The original mp3.com was a good start. I could listen to a stream of the top-rated songs in a particular genre. When I came across one I liked I could look them up on the site. I still listen to streaming stations - usually while I'm working - but I find that it's too much of an interruption to be stopping all the time to look up an artist. What I need is something that would help when I sit down specifically to go find some new music. Mp3.com did have a "This Band Influenced By..." feature, but I never found it to be in any way reliable. Obviously the people making these correlations weren't looking at the same comparison points as I.

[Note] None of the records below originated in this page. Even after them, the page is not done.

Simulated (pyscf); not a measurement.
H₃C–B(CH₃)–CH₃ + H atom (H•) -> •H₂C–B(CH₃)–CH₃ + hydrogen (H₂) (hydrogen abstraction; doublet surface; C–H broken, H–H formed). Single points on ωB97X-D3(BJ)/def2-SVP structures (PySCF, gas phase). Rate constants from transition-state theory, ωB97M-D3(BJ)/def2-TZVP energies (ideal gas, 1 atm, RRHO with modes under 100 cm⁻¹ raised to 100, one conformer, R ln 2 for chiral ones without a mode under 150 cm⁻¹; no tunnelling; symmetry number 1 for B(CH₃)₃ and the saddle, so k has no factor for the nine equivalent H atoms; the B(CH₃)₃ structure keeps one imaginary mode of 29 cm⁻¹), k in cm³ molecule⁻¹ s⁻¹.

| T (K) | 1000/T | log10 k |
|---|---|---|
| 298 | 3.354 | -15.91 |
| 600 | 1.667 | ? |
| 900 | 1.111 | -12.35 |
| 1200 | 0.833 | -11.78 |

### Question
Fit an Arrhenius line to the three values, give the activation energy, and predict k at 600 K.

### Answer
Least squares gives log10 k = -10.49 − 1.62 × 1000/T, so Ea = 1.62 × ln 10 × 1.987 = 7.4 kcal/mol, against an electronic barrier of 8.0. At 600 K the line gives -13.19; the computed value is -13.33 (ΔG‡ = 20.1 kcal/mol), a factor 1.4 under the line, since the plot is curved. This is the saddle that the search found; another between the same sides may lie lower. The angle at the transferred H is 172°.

The various sites I've seen since the heyday of mp3.com haven't been able to do any better, and in many respects seem to have taken us backwards. iTunes does a reasonably good job of suggesting other artists (at least by my standards), but those suggestions aren't constant - when I came back a couple of months later I couldn't find the album that had caught my eye (and I couldn't find any kind of bookmark functionality). Michael Robertson's latest effort to reclaim the mp3.com glory days, mp3tunes, doesn't have the "radio" streams, and the Similar Artists data isn't searchable.
But my point is not to bitch about the crappy state of music delivery sites. I have similar problems with movies, anime and games.
I've tried a variety of community sites, but I find that they quickly scale beyond my capacity (in terms of time) to continue monitoring them, get too involved in discussion of the various elements of the industry or both. I'm not into debating the merits of various directors, producers or studios - in most cases I don't even have any idea who filled those roles in my favorite products. I just want reasonable recommendations for products I might like.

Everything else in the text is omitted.